Bethpage's parade took place two weeks before the holiday, but it felt like summer. NewsdayTV's Steve Langford reports. Credit: Newsday/James Carbone

Bethpage helped kick off the St. Patrick’s Day parade season Sunday with its 32nd annual procession, this year including more than 20 Long Island fire companies, a Kiwanis group, vintage cars, boys and girls scout troops and eight bagpipe bands.

The cacophony of dozens of pipers and drummers from Long Island and New York City warming up carried for blocks as they mustered in preparation for the parade, making adjustments in their tweed paddy caps and tall black busby hats, tartan kilts and spats.

George Bello, a drummer with the Clan Gordon Highlanders Pipe Band, based in Locust Valley, said he has marched in the Bethpage St. Patrick’s Day parade — and others religiously celebrating the day — for many years.

“It’s gospel,” Bello said.

The crowds are smaller now than they were decades ago, he said, and fewer young people seem to be interested in learning the bagpipes and drums. Bello blamed electronics.

“It takes a lot of hours” to learn, “and you gotta put your phone down.” His group does have two new young members — a sister pair: one drummer and one piper.

Harrison Warehime, 4, of Bethpage waves as marchers in the...

Harrison Warehime, 4, of Bethpage waves as marchers in the Bethpage St. Patrick's Day parade make their way along the route on Sunday. Credit: Morgan Campbell

Events began Sunday with Mass at St. Martin of Tours R.C. Church and continued outside under clear blue skies and bright sunshine with the start of the parade on Central Avenue. Ray O'Donnell, a former member of the NYPD and a Bethpage resident for more than 50 years, served as parade grand marshal.

“It's an honor and a privilege,” O'Donnell said.

Marching and performing with the Highlanders is a family tradition for Richard Michie. He played drums and marched with bagpipers for 27 years. For the past decade, Michie said Sunday, he’s been a spectator, but has passed the tradition on to his son, a piper, and to his grandson, Tyler Michie, 16. Tyler said he has been playing with the band “my whole life,” and is now a drum sergeant.

Tom Fleming, a retired officer in the Nassau County Police Department, marched on Sunday with the Nassau County Police Emerald Society Pipe Band. He took up the bagpipes 30 years ago, attracted by the “tradition” and “a sense of pride in my heritage.”

The parade is also a tradition for members of area Brownie and Girl Scout troops. Teresa Fryer, who has Irish and Scottish ancestry, said her 13-year-old daughter marched when she was a scout. Sunday was her 9-year-old daughter's turn.

“It’s a fun day,” Fryer said, “My kids get a kick out of it.”
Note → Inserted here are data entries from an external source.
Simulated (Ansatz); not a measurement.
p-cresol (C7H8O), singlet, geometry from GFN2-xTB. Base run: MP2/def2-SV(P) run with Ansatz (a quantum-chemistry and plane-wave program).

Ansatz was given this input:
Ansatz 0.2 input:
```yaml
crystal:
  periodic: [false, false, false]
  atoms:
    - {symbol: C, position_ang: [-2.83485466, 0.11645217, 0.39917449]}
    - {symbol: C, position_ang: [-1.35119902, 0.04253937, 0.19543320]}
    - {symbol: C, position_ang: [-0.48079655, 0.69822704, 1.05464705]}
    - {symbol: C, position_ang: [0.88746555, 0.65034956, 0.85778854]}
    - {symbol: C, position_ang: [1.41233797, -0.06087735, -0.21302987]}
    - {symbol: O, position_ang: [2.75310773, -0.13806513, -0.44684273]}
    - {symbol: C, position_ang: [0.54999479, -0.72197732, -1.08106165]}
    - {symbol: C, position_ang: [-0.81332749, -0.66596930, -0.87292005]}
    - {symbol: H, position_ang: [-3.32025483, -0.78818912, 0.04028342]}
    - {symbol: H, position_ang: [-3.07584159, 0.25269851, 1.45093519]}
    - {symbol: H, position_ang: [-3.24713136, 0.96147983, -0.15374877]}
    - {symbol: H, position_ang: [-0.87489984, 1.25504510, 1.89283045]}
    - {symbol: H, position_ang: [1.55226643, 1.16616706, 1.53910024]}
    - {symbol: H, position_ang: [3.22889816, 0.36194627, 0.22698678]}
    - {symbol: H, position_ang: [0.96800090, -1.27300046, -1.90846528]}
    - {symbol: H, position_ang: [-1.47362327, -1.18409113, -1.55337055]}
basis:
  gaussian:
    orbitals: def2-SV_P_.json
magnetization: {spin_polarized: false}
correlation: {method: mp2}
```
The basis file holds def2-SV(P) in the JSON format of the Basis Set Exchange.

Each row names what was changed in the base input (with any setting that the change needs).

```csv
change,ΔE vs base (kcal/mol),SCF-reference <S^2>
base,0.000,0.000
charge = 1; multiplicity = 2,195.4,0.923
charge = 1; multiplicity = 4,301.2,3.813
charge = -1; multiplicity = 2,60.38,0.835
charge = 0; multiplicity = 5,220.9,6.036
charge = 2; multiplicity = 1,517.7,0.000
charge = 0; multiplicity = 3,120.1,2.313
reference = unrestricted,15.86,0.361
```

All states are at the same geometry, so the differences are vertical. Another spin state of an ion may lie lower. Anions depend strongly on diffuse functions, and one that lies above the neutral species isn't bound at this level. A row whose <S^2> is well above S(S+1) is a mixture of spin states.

Casey Reinhardt, 9, who sported shamrocks on each cheek, has marched in the parade for “three or four years.” Casey said she enjoys the parade as a chance to “spend time with my friends”— and “to get a lot of steps in.” Her friend Camilla Fieger, 7, said it was her third year marching, and agreed it was a fun way to spend time with her friends, and also her grandparents.

As the parade made its way along Central Avenue, the procession passed the house where Malia Shariff, 7, has lived her whole life. Malia, who had stuck a small Irish flag jauntily in her ponytail, agreed with the thought that anyone can celebrate St. Patrick’s Day, no matter your heritage. Asked about the music of the bagpipe groups passing by, she pronounced it “quite good.”